The Bishop of Carlisle has just given us a gift to match that promised by the Archbishop of Canterbury in token of his ‘absolute support‘ for the project.
This is an especially remarkable gift considering the dire financial straits facing the diocese at the moment, and is an enormous encouragement. It is so good to know our diocesan bishop is fully committed to the vision. He has always been supportive but the financial assistance just given is much more costly.
The financial difficulties facing our diocese (Carlisle) are far from unique. Many other dioceses are facing rising costs and lower incomes. Giving, especially, seems to have been hit by the economic downturn. It seems ‘big society’ needs spare money sloshing around to have any hope of working.
But this (growing) budget deficit carries in it the seeds of collapse of the entire parish system as we know it. As the vast majority of diocesan costs are its clergy (86% in Carlisle), the only way to realistically address it is reduce the number of clergy. So the parishes have to be bolted on to the care of the remaining clergy, who are consequently spread more and more thinly, and become increasingly stressed as they fail to meet parishioners’, and their own, expectations.
So the need to find an alternative approach to funded stipends in middle-class houses has an increasingly sharp economic driver to it.
However, the economic malaise reveals a deeper shortcoming with the existing system – that of the ‘professional’ clergy. Not in the original sense of one who ‘professes’ a certain life or talent, but of the managerial approach to church life. From where has the idea arisen that the Kingdom of God requires paid professionals living in large houses? What is the theology that gives rise to this unquestioned, but now increasingly unsustainable, practice?

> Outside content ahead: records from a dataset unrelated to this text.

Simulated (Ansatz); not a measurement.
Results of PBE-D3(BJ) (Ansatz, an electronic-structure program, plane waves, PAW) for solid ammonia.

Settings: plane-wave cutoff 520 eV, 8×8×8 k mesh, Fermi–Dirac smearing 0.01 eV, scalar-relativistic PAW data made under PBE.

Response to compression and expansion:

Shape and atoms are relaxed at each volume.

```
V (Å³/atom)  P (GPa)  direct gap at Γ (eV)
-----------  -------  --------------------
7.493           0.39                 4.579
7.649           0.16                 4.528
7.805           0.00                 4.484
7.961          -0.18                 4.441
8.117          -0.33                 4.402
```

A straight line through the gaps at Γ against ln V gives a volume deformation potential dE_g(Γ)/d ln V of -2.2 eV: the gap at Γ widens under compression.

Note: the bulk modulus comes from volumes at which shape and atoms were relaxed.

In the second chapter of the book of Acts we read that, as a direct consequence of the coming of the Holy Spirit at Pentecost, people started living in real community, sharing meals and possessions, ‘holding all things in common’. This was the restoration of humanity made ‘in the image of God’, the God who himself is three persons in communion.
There is a great need to rediscover this understanding of the work of the Spirit, to rediscover the real meaning of ‘community’, not just between people, but also between people and creation. For we, ourselves, are ‘of the soil’. ‘From dust you have come, to dust you shall return.’ But, and this is the extraordinary promise of Jesus’ resurrection, the dust from which he came did NOT return to the dust of the ground, but was transformed into ‘new creation.’ Thus the promise of new life is not just for humanity, but as proclaimed by the Bewcastle Cross, for all creation.
It is this passion for a rediscovery of the whole Gospel of Christ that, I know from conversation with him, is what the motivates the Bishop in his support of the vision for the Bewcastle or Borderlands Minster.
We are hoping to complete the purchase of the small farm, known as Greenholme (CA6 6PW), this month.